Five Secret Killers of Company Growth – Business Operations Performance Management

I have been a part of and have observed many start ups and big organizations on their growth trajectories. It is interesting to see how some businesses outperform themselves year on year while others suddenly start declining and eventually die. How and why does this happen ? What are the major Killers of Company Growth ?

Here are some of my thoughts and supporting images from Tom Fishburne, THE Marketoonist :

Growth Killer # 1 : Goals (or Lack of) – A company needs a clearly defined goal to bind the team together for consistent efforts towards success. This may be an obvious fact, but very few companies drum the goal into the hearts and minds of their people every opportunity they get – Vision is important but not as important as the Mission. State your mission, define it clearly and revisit it every chance you get.

Growth Killer # 2 : Hierarchy (or too much of) – While organization charts are important to set a structure to the company, it becomes very limiting when bureaucracy sets in and meritocracy is overlooked especially in today’s dynamic business environment. If every new idea or initiative has to go through ten layers of approval and justification, people just stop having bright ideas and acting on them.

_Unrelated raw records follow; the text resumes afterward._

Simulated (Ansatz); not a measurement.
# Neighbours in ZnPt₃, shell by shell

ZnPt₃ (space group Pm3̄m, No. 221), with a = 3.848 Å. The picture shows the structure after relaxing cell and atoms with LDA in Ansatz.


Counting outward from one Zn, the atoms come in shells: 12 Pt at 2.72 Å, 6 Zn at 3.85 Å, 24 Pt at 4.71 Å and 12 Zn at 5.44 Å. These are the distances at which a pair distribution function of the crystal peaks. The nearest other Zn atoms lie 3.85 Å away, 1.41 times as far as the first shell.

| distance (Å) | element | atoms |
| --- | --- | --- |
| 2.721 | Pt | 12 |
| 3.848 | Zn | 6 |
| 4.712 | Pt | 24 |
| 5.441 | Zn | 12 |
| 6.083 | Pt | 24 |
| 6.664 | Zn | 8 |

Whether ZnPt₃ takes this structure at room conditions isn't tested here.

Growth Killer # 3 : Square pegs in Round holes (or vice versa) – You land into this performance killer when you start a dangerous trend of creating positions for people and not finding people for positions (right fits). You then have great people in completely wrong roles – is it a wonder that they are not great contributors to your growth trajectories anymore ?

Growth Killer # 4 : Fear (or Risk Averseness) : Where there is a culture of fear, no matter how much you motivate or engage your people, they definitely will not step up or out of their comfort zones. It is as important to encourage “mistakes” as it is to reward successes. Companies need to create an environment where people are not afraid to give and be their best and to challenge the status quo else you can just say bye-bye to growth.

Growth Killer # 5 : Metrics (or the wrong ones) : As often said, what cannot be measured cannot be improved. But it is critical to keep figuring out the right metrics for your company (derived from your Goal). Are you measuring your sales opening ratios or just your closing ratios, your investment in R&D/new offering or only your profitability ? Measuring the “Right” Metrics is critical so that the long-term growth goals are not sacrificed at the altar of short-term profitability.

What do you think matters most for a company to keep growing ? What are your views on the Killers of Company Growth ? What goals are you planning for your company in the year ahead  ? Would love to hear your take.